If you haven't watched the Bucket List, the movie gods demand that you do so immediately.
Like the many pieces of modern art that has been discussed in this contemptuous journal, this author would be damned if the philosophy encased within the thick lines of cinematography and dialog were not explored.
The premise seemed simple enough, two men about to die making a list of things (mostly reckless activities) before they "Kicked the Bucket". As one can easily surmise, this movie was just ripe with realizations and epiphanies packaged in either tear jerking moments or witty exchanges.
One could go on and just post a review but that's not the point now isn't it? Two quotes from other masterpieces of contemporary art kept popping up into my mind while watching this movie. "A Man's mortality is a compass that points his way in life." The quote, which is taken from Trias the Betrayer from the game Planescape: Torment, further illustrates that when we are faced with the inescapable truth of our own demise, we get direction. Why else are people rushing to gain riches or garner treasures whether they are physical or otherwise? While one can argue that this is not the consistent case with regards to the two main characters of the Bucket List, a closer look would tell you that they do indeed ascribe to this, the only difference being that after being faced with a clear time limit to their mortality, Morgan Freeman and Jack Nicholson's characters let go of the fear of losing their way, and in the case of Freeman, there is a scene that illustrates this clearer.
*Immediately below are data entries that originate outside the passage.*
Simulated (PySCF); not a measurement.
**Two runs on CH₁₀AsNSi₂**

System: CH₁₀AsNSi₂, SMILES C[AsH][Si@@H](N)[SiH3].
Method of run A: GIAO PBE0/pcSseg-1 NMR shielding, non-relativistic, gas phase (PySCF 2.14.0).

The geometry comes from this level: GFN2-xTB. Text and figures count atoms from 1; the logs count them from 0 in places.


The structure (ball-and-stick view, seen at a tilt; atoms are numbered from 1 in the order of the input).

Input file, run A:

The second quote was actually an answer when a friend once asked what makes me happy: "Life... is strength. That is not to be contested; it seems logical enough. You live; you affect your world." The main antagonist for the second installation of the Baldur's Gate series is perhaps, contradictory to the nature of the plot. Then again, supporting characters and the main protagonists themselves illustrate just how living and the influence that comes with it is such a powerful force.
It was probably intentional that certain life inquiries like those of love, faith, logic and perception were thinly veiled in character dialog. Were we really watching a simple story, or a reflection of our thoughts with regards to living and dying? Such queries may not hit home immediately to some people, but for someone who has lost a loved one, these reflections become quite evident.